Of course, the proportion of companies that lose a vote in any season is tiny (very rough guess: less than 2% of the All Share) and the "shareholder spring" itself had only a handful of defeats. So really investors only needed to turn the dial by one notch to deliver a record season. I suggested that getting defeats into double figures, while still meaning 95% of companies get shareholder approval, would send a pretty important signal.
It's pretty clear now that is unlikely to happen. So far there have only been two pay defeats - Pearson and Crest Nicholson - and both were on the advisory remuneration report vote, not the binding remuneration policy vote. This means that, for all the pre-season puffery, no companies have been given a binding direction by their shareholders because of their approach to executive pay. However you cut it, this year's AGM "fireworks" have been duds.
However, the other thing that is being put about in the business pages is that while, yes, there haven't been the number of defeats people were expecting this is because of successful shareholder engagement behind the scenes. There are couple of examples being briefed of companies pulling resolutions before the vote to avoid defeat, or making big concessions during engagement with shareholders.
I'm a bit sceptical for a couple of reasons. First, this is a line I have heard quite a lot over the years, primarily from asset managers that tend to vote with management most of the time. So it's not clear to what extent the engagement that has taken place this year differs from other seasons. Second, companies are not stupid. Like any good negotiators, in a tricky situation they are going to go into an engagement with a headline ask, and an acceptable fallback position. We don't know to what extent the agreements that are being agreed between companies and asset managers represent where the former party wanted to be in the first place.
Which leads onto the key point in all this. No-one outside the closed circle of corporate executives, asset managers and remuneration consultants really knows what is going on. Because asset managers prioritise confidentiality in engagement, exactly what deals are thrashed out - and who amongst them is doing the most thrashing! - is not information that is available to the public. I know there are some good people out there who do feel a responsibility to try and bring some of the public concern about executive pay into their discussions with companies. But I know there is a lot of bullshit out there too. I have been hearing the "we are engaging behind the scenes" line from asset managers that I know put little pressure on for about 15 years.

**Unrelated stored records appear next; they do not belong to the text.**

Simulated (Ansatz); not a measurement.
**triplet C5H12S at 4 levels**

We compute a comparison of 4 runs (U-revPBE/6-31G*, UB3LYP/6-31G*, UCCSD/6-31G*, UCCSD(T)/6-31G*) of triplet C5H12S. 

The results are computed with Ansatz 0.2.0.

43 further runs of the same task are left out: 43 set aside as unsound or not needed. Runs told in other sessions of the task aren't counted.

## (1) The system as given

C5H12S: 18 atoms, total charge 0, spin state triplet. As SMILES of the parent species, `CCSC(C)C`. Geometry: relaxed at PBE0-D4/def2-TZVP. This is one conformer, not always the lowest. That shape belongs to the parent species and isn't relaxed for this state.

Many of the people who exercised the votes that approved the executive pay arrangements that are apparently now egregious are still pushing the same (Vote For...) buttons. Are we sure that they have changed? In my experience, many people within asset management continue to hold views on executive pay that are well to the Right of the public (who are often considered to hold very ill-informed views about the value of executive talent). It's not obvious that we should conclude that there has been a real change unless we get some real evidence.
So I would not advise people (including business journos) to accept the "it's all getting sorted out in private" line uncritically. More generally, I don't think the current position is going to hold for the asset management industry. Executive pay continues to be a subject of public debate, and anger. This season the headline output of what shareholders do - votes - may fall rather short of the pre-match build-up. In fact, it could be interpreted as evidence that shareholder oversight is far too weak a tool. But I don't think arguing that "we're sorting it out in private but can't tell you about it" is going to convince many waverers that actually yet another season where the vast majority of companies got approval is actually OK.
In the current environment does making private deals between corporate executives and major financial institutions, and telling the public they can't be allowed in, over an issue as politically charged as executive pay look like a great outcome? I think shareholders are going to have to become much more open about their engagement and its results, and they really need to think about the public output that voting in favour but engaging privately creates. Even so, I am not sure another season where even people who follow executive pay will have seen very little happen is going to do much to stop the the drift away from shareholder oversight as a public policy tool.